Fine Gael Candidate for Cork North West has made an assurance that Irish will not be removed as compulsory language for the leaving certificate for a generation or two. Commenting on recent misrepresentations of Fine Gael policy on the matter, Deputy Creed said;
“The most frustrating issue I have encountered during the course of this election campaign is the misrepresentation of Fine Gael policy on the Irish language. Representing a Constituency with a large Gaeltacht area, this matter is hugely important and must be clarified”.
“Fine Gael is strongly committed to the development of the Irish language and the Gaeltacht regions. We recognise the value and cultural importance of our Irish tradition and heritage and we are determined to ensure the language and the Gaeltacht regions survive and prosper”.

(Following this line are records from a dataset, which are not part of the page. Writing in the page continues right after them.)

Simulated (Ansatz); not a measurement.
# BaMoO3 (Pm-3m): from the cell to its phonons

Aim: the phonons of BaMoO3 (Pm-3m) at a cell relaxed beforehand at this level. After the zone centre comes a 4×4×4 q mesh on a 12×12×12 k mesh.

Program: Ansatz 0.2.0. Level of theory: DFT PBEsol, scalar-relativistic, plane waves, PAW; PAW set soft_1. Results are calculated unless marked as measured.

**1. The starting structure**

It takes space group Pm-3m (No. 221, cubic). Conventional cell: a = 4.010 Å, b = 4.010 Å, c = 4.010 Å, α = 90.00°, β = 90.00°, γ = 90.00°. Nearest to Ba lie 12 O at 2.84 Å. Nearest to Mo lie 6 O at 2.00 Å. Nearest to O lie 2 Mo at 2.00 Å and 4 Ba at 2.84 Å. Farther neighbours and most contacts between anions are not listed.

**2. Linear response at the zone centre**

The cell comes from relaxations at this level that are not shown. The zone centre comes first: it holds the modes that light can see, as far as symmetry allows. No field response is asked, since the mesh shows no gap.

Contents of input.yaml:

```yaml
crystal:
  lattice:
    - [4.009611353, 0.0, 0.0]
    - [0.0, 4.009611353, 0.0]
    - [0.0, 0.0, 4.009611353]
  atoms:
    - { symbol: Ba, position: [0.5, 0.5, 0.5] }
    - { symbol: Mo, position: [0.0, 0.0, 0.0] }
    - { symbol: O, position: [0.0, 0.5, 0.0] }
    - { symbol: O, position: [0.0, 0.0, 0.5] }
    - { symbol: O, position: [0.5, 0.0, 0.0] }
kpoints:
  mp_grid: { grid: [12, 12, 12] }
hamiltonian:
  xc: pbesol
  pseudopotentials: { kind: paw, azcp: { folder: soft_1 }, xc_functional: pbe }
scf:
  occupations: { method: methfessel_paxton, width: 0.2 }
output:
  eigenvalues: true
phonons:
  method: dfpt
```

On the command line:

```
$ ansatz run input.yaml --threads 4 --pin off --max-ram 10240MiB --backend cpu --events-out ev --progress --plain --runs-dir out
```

“We are committed to overhauling the way in which Irish is taught at primary and second levels of education, to ensure teachers are equipped with the right tools to instil a love of the language for all students, and that the curriculum is designed to inspire students to continue speaking the language after leaving school”.
“We believe that reinventing the way we teach Irish will encourage more students to study the language and engage with it beyond the school system. We believe compulsion has not fostered growth or commitment to the language. We will overhaul the curriculum at second level and we will critically examine the effect of current training methods of teachers to teach. Irish as an optional subject for Leaving Certificate will only apply following consultations on both matters”.
“We will allocate 50% of marks to oral Irish exams. A study on a double curriculum to Leaving Cert will be investigated, one on the current system and a second in communicating Irish. The questions of extra points for third level entry will be investigated. Fine Gael will double the proportion of Irish students sitting the Higher Level Leaving Certificate exam by 2018”.
“We will investigate the development of a national proficiency scale for the Irish language. This ten point scale would allow every citizen to have their competence assessed and use modern teaching methods and modern technology to gradually improve their proficiency at a pace that suits themselves”.
“We have a Constitutional obligation to preserve and promote the language. There has been a politically motivated cynical attempt to misrepresent our position. There are groups and individuals who are masquerading as protectors of the language who simply wish to undermine Fine Gael at every turn. Instead of campaigning against the failed Government policies towards the language of the last eighty years, they instead wish to challenge those who seek to put forward a progressive policy to ensure the language has a future. The very least they could do is read our policy and show some honesty”.